Re: [RFC PATCH v2 05/18] sched: add task flag for preempt IRQ tracking

From: Josh Poimboeuf
Date: Thu Jun 23 2016 - 11:55:44 EST


On Wed, Jun 22, 2016 at 05:09:11PM -0700, Andy Lutomirski wrote:
> On Wed, Jun 22, 2016 at 9:30 AM, Josh Poimboeuf <jpoimboe@xxxxxxxxxx> wrote:
> > Andy,
> >
> > So I got a chance to look at this some more. I'm thinking that to make
> > this feature more consistently useful, we shouldn't only annotate
> > pt_regs frames for calls to handlers; other calls should be annotated as
> > well: preempt_schedule_irq, CALL_enter_from_user_mode,
> > prepare_exit_to_usermode, SWAPGS, TRACE_IRQS_OFF, DISABLE_INTERRUPTS,
> > etc. That way, the unwinder will always be able to find pt_regs from an
> > interrupt/exception, even if starting from one of these other calls.
> >
> > But then, things get ugly. You have to either setup and tear down the
> > frame for every possible call, or do a higher-level setup/teardown
> > across multiple calls, which invalidates several assumptions in the
> > entry code about the location of pt_regs on the stack.
> >
>
> Here's yet another harebrained idea. Maybe it works better than my
> previous harebrained ideas :)
>
> Your patch is already creating a somewhat nonstandard stack frame:
>
> + movq %rbp, 0*8(%rsp)
> + movq $entry_frame_ret, 1*8(%rsp)
> + movq %rsp, %rbp
>
> It's kind of a normal stack frame, but rbp points at something odd,
> and to unwind it fully correctly, the unwinder needs to know about it.
>
> What if we made it even more special, along the lines of:
>
> leaq offset_to_ptregs(%rsp), %rbp
> xorq $-1, %rbp
>
> IOW, don't write anything to the stack at all, and just put a special
> value into RBP that says "the next frame is pt_regs at such-and-such
> address". Do this once on entry and make sure to restore RBP (from
> pt_regs) on exit. Now the unwinder can notice that RBP has the high
> bits clear *and* that the negation of it points to the stack, and it
> can figure out what's going on.
>
> What do you think? Am I nuts or could this work?
>
> It had better not have much risk of breaking things worse than they
> currently are, given that current kernel allow user code to stick any
> value it likes into the very last element of the RBP chain.

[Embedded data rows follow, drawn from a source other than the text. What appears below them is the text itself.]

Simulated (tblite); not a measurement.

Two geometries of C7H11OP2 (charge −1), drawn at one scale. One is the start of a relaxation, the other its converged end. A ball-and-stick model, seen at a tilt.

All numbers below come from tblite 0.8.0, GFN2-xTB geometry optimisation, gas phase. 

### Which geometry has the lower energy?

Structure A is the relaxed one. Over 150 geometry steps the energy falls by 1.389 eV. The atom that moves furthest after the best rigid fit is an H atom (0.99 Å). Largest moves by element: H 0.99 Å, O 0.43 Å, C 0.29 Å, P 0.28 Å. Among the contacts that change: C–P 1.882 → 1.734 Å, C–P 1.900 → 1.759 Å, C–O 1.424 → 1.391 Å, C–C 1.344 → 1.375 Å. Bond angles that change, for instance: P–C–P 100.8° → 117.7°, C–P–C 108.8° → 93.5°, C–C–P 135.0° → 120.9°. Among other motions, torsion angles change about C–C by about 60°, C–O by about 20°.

I think it's a good idea, and it could work... BUT it would break
external unwinders like gdb for the in-kernel entry case.

For interrupts and exceptions in kernel mode, rbp *is* valid. Sure, it
doesn't tell you the interrupted function, but it does tell you its
caller. A generic frame pointer unwinder skips the interrupted
function, but at least it keeps going. If we encoded rbp on entry, that
would break.

--
Josh